The Los Gatos Town Council last week sent safety improvements on Shannon Road back to the drawing board an effort to make the designs mesh with the rural, country feel of the road.

Dozens of residents who live along the stretch of Shannon Road between Los Gatos Boulevard and Cherry Blossom Lane voiced their concerns at an April 18 meeting that the current designs were incompatible with the rural feel of the area.

The town has been working to install sidewalks, bike lanes and street parking to improve the safety of the road, which is a popular route for students at Blossom Hill Elementary, Van Meter Elementary and Fisher Middle schools to bike or walk to school.

“I love this street,” Mayor Maria Ristow said. “It’s beautiful, but I think it will also be beautiful when there’s sidewalks and bike lanes.”

The council’s vote also transferred thousands of dollars in town funds to the project, while requiring that staff revise the design to add more trees and remove parking spaces and host an in-person, on-site meeting with neighborhood residents to explain the changes.

Several residents who spoke at the meeting last week said they felt the design did not reflect the small-town, country feel of the neighborhood and that neighbors did not have enough time to process the latest version of the plan.

“I felt like we took kind of a downtown San Jose design … and we tried to stuff it into what’s a country-feel road,” Councilmember Rob Rennie said of the first design.

The first design included ballards, which were meant to add a buffer to the bike lane. After resident feedback, the ballards have since been removed from the project design.

Eleven trees will be removed from the area during construction, Burnham said. Staff’s current proposal could include up to 14 trees to be planted along the road.

Town staff doesn’t have the time to start the design from scratch, Parks and Public Works Director Nicole Burnham said at the meeting.

Los Gatos secured more than $1.1 million in grant funds, but they must be used or committed to a project by January 2024.

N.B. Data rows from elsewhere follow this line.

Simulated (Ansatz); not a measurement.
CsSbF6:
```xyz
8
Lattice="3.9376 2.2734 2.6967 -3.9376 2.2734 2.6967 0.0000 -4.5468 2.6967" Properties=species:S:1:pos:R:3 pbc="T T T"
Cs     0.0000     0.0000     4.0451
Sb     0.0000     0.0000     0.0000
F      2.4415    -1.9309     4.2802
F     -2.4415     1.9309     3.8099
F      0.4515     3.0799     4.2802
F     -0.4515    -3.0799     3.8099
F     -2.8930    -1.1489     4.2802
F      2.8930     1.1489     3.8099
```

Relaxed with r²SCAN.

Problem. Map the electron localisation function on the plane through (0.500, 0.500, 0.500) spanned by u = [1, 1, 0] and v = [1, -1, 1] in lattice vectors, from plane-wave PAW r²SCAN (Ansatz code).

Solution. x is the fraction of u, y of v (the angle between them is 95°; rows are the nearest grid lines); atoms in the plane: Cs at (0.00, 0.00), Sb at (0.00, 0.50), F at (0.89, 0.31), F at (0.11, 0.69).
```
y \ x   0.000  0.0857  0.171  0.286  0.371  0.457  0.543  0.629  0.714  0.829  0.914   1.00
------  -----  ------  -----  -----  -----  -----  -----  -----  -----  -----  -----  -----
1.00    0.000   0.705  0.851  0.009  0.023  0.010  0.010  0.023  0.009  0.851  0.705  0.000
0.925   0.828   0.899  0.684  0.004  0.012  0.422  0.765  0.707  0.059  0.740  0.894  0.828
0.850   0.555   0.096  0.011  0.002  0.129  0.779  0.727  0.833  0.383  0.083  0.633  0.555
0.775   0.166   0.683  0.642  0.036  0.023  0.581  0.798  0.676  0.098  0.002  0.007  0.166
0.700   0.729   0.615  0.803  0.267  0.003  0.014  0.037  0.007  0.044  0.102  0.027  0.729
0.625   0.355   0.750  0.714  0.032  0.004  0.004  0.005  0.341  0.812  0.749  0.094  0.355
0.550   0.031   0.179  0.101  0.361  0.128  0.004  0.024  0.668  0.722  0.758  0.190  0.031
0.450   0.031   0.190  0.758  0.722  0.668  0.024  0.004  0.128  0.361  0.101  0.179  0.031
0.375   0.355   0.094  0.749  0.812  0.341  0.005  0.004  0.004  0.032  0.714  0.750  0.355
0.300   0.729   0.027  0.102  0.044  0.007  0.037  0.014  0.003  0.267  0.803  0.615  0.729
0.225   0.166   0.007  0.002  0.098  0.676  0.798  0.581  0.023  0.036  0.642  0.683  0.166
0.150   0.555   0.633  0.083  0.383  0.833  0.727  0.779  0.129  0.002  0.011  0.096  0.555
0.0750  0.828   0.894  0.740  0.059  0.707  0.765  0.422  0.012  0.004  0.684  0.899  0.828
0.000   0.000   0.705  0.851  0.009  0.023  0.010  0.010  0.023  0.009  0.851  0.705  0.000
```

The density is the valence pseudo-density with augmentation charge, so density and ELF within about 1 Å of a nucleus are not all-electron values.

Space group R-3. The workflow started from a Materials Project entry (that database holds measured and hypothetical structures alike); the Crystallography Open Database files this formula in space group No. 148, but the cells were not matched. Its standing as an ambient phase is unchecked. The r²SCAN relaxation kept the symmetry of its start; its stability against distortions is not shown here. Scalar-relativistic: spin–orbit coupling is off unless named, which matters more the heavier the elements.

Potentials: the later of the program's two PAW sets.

“In all honesty, if we get sent back to the drawing board to redesign this, I don’t know that we can be done by January. That’s just the truth. … I don’t know that we could pull that off,” Burnham said.

Last year, the council accepted a $174,000 grant from Santa Clara Valley Transportation Authority for the project, which is estimated to cost $2.4 million. The town also received a $940,000 grant from the Metropolitan Transportation Commission and VTA in 2018.